Smith, who received both his M.Div. and Ph.D. from Southern, will serve as associate professor of church history. He has been the senior pastor of Sharon Baptist Church in Savannah, Tenn., since 2013, a role he will continue while serving at Southern.

“Eric Smith is a premier historian who has already produced a wealth of important research on the Baptist tradition and church history,” Mohler said.

“He is a model scholar with the heart of a pastor. His research is stellar, and his heart for the church is evident. I am incredibly proud that he has joined the Southern Seminary faculty, and generations of students will bear his professorial imprint.”

Smith is the author of three recent books on Baptist history: Order & Ardor: Oliver Hart and the Revival of Spirituality of the Eighteenth-Century Regular Baptists of South Carolina (University of South Carolina, 2018), Oliver Hart and the Rise of Baptist America (Oxford, 2020), and John Leland: A Jeffersonian Baptist in Early America (Oxford, forthcoming 2022).

Smith previously served as an adjunct professor at Southern for several years and says it’s an honor to teach students at the institution that educated and invested in him.
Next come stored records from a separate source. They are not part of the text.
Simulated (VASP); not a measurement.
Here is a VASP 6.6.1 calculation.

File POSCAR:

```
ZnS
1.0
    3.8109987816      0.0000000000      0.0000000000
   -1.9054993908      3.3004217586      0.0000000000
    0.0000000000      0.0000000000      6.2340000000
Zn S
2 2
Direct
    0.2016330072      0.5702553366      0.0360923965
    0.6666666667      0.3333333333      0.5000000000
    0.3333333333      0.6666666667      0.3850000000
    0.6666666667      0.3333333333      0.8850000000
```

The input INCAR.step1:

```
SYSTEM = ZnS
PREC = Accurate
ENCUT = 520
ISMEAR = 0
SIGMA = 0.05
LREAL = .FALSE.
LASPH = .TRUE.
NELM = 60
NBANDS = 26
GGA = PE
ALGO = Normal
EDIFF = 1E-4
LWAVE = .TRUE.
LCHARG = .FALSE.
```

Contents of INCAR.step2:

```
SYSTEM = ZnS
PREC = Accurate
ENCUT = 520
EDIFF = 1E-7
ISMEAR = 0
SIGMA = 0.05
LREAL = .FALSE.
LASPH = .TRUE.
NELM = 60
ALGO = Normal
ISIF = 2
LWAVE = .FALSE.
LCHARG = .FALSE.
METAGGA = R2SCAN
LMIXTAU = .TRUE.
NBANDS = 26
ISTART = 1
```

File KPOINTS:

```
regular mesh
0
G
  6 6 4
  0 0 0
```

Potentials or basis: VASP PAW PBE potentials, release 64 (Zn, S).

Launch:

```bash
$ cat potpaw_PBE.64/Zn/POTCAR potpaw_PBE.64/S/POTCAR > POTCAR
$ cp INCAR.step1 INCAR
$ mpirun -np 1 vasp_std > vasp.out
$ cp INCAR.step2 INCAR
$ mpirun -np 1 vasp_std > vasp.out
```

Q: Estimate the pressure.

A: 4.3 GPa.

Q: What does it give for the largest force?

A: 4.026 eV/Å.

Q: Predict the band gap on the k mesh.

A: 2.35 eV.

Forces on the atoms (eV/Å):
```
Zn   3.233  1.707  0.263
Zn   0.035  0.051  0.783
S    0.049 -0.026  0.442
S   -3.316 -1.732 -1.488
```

“I am thrilled and humbled to join the faculty of Southern Seminary, an institution God has used to shape my life and ministry so profoundly over the past 15 years,” Smith said. “The opportunity to now invest in a new generation of students is a sweet and unexpected gift from the Lord’s hand. I am especially excited to be teaching courses in American and Southern Baptist history at an institution with such a rich heritage and the place where I first learned the Baptist story.”

A native of Dyersburg, Tenn., Smith has worked in local churches since graduating from Union University in 2008, first as pastor of Curve Baptist Church in Ripley, Tenn., from 2008-2013. While in college, he served as college minister at Englewood Baptist Church.

He fits Southern’s faculty well as a scholar who is also deeply devoted to the local church.

“Eric Smith has established himself as one of the most gifted and prolific young historians of Baptists in America,” said Provost Matt Hall. “His scholarly work is of the highest standard and reputation.

“But Dr. Smith is also a dedicated pastor and churchman. This wonderful combination makes me especially happy to welcome him to the Southern Seminary faculty. His addition strengthens the already outstanding church history department in the School of Theology. I cannot imagine a better place or time for students of Baptist history than SBTS right now.”